Court of Appeals of North Carolina

November 21, 2017

WILLIAM RUSSELL JOHNSTON, Plaintiff,
v.
ALLYSON SCOTT JOHNSTON, Defendant.

          Heard in the Court of Appeals 9 January 2017.

         Appeal by defendant from order entered 20 January 2016 by Judge Lloyd Michael Gentry in District Court, Caswell County No. 15 CVD 312

          Manning, Fulton, & Skinner, by Michael S. Harrell, for plaintiff-appellee.
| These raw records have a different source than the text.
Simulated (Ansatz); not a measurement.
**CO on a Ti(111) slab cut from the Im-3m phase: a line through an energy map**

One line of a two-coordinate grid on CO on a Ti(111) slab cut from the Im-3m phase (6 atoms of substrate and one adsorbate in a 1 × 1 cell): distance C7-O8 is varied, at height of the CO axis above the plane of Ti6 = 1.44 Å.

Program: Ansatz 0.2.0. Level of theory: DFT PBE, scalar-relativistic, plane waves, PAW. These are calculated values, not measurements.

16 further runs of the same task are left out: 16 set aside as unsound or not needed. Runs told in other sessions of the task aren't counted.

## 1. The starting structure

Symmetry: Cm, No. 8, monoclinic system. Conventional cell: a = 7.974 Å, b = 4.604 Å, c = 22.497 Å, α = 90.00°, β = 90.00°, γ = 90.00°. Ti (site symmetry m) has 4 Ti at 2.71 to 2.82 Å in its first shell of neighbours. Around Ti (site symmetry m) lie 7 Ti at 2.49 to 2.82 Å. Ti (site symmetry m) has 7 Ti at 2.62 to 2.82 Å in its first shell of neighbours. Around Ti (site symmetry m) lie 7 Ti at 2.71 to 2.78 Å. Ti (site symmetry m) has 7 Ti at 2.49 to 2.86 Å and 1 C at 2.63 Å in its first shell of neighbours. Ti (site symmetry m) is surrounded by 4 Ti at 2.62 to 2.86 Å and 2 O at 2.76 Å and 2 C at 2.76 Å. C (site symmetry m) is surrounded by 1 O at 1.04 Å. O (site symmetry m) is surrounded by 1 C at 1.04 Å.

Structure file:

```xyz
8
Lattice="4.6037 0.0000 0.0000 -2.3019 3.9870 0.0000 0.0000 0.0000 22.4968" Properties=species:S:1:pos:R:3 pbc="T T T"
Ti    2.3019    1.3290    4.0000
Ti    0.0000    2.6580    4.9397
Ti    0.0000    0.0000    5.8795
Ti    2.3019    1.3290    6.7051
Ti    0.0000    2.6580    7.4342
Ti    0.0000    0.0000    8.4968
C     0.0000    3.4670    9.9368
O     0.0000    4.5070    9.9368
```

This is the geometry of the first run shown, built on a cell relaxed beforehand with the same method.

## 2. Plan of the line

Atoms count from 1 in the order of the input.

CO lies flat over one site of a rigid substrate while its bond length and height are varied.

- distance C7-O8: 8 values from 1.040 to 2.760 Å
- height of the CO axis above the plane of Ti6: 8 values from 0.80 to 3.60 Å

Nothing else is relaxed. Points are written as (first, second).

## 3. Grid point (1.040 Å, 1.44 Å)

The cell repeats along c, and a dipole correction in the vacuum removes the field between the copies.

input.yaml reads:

          Tharrington, Smith, LLP, by Steve Mansbery, for defendant-appellant.

          STROUD, Judge.

         Defendant Allyson Scott Johnston appeals an order denying her motion to dismiss the case filed by plaintiff in Caswell County and to have it transferred to Wake County. Because defendant's custody claim was filed in Wake County before plaintiff filed his claim in Caswell County, the district court in Caswell County did not have subject matter jurisdiction over the custody claim. We reverse the order denying defendant's motion to dismiss, remand for consideration of defendant's motion for sanctions, and vacate the temporary visitation and custody orders.

         I. Background

          On 4 April 2009, plaintiff William Russell Johnston ("Husband") and defendant Allyson Scott Johnston ("Wife") were married. The parties had two children, one in 2012 and one in 2014. The parties separated, although the exact date is in dispute, and on 15 September 2015, Husband filed a complaint in Caswell County against Wife for custody, divorce from bed and board, and equitable distribution, alleging the parties had separated on 2 August 2015. On 22 September 2015, the complaint was served on Wife. Thereafter, on 1 October 2015, Husband voluntarily dismissed his Caswell County complaint without prejudice.

         On 8 October 2015, Wife filed a complaint against Husband in Wake County for custody, child support, post-separation support, alimony, and attorney fees. A temporary custody hearing was set in Wake County for 15 December 2015. Husband was not served with the Wake County summons and complaint on the sheriff's initial attempts, and he later admitted that he intentionally avoided service. On 13 October 2015, Husband filed a second complaint against Wife in Caswell County for custody, divorce from bed and board, and equitable distribution; the complaint fails to note the active suit in Wake County, although husband was aware that it had been filed.

         On 19 October 2015, Husband filed a motion in Caswell County requesting entry of an order for temporary child custody and visitation. On 2 November 2015, Wife filed a motion to dismiss the Caswell County case for lack of jurisdiction because of her prior pending action in Wake County. Also on 2 November 2015, the district court heard Husband's request for temporary custody, although Husband was not present and his attorney admitted he did not come to the hearing he had scheduled for temporary custody because he was avoiding service in the Wake County case:

MS. RAMSEY: His client's not even here. His client is asking for temporary custody of the children, and he's not even here. The reason he's not here is because he knows, if he comes in here, he's going to be served with this Wake County action. He's avoiding service.
THE COURT: Well, let me say this. Mr. Bradsher, you need to get your client available for service so -
MR. BRADSHER: Your Honor, I don't doubt it. But there's nothing that says he has to make himself available. And we're prepared to go forward today . . . . We have everybody here.
. . . .
MR. BRADSHER: Your Honor, I mean, this is a civil matter.
THE COURT: Okay. Okay. As a directive from the bench, make sure your client is available for service on this -- on her -- on the Wake County case --
MR. BRADSHER: I don't know that I have the ability to do --
THE COURT: -- this week. Somebody in this room can get Russell Johnston into the Sheriff's Office to get served this week. Well, maybe I -- I'm just telling you he ...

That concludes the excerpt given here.